Denying that graffiti is protectable under the 1990 Visual Artists’ Rights Act, Jones Day attorney Meir Fader tried to make the case that the artists themselves would also be in violation when they painted over each other’s work. 

“I am not arguing that nothing temporary could ever achieve recognized stature … it’s the fact that this is all part of a larger operation of ‘creative destruction,’” Fader said, arguing before a three-judge appeals court in Manhattan. 

It was fall 2013 when the muse of destruction inspired Fader’s client, Gerald Wolkoff, to demolish the warehouse properties he had owned for over a decade so he could make way for luxury condominiums in the rapidly gentrifying Queens neighborhood of Long Island City.

Led by Jonathan Cohen, the so-called aerosol artists whose dramatic works dominated the warehouse landscape took Wolkoff to court.

A court denied them an injunction but made sure to emphasize that the VARA issue remained unsettled. Despite the warning that any pre-emptive action he took against the artwork could expose him to money damages, Wolkoff elected to whitewash all the buildings in the eight days it took the court to deliver its VARA ruling.

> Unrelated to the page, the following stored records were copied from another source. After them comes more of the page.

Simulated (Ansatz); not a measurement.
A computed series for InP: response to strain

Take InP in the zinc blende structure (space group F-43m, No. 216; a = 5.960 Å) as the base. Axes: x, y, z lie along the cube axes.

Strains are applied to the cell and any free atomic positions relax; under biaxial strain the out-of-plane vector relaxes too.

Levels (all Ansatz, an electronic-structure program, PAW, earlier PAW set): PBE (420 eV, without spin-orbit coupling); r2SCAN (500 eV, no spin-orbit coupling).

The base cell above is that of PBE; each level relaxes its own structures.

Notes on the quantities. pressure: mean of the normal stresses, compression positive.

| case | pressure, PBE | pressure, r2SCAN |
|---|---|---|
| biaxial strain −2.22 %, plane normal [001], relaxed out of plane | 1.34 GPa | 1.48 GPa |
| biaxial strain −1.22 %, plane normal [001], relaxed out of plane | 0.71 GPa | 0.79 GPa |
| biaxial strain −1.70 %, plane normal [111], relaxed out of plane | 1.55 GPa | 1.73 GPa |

U.S. District Judge Frederic Block awarded the artists nearly $7 million in damages last year, setting the stage for Wolkoff’s appeal.

The appellate panel was quick this morning to push back against Fader’s argument that ephemeral art might be less than deserving of federal protection.

“There are all kinds of galleries that perhaps you and I don’t go to that have temporary installations,” said U.S. Circuit Judge Barrington Parker, who owes his seat on the bench to President George W. Bush.

Fader insisted that Judge Block had given too much weight to the testimony of appraiser Renée Vara, and he also took issue with the judge for awarding maximum damages “across the board.”

“These were all things that were part of a large operation,” he said. 

Here, too, however, the panel pushed back.

“Well, so is the Metropolitan Museum of Art,” said U.S. Circuit Judge Raymond Lohier, who was appointed by President Barack Obama.

Speaking for the artists Friday, Eisenberg & Baum attorney Eric Baum said there was “etiquette” in place at 5Pointz. He noted that Cohen, whom Wolkoff himself had designated as curator of the space, did not permit anyone to remove longstanding works without express permission from the artist. Rotating walls of art by less-established artists were understood to host ephemeral works.  

Lohier asked Baum if a work of art could attain recognized stature entirely based on its location. Baum said that could be a “starting point.” 

U.S. Circuit Judge Reena Raggi, another Bush appointee, maintained location does matter. Like an open-air museum, 5Pointz was an international tourist destination and attracted the world’s best aerosol artists.

“If a chip comes from the Parthenon, it’s going to have a stature” greater than from a building on 34th Street, said Raggi. “Any scribble by Picasso is going to have more stature than something I scribble here today.”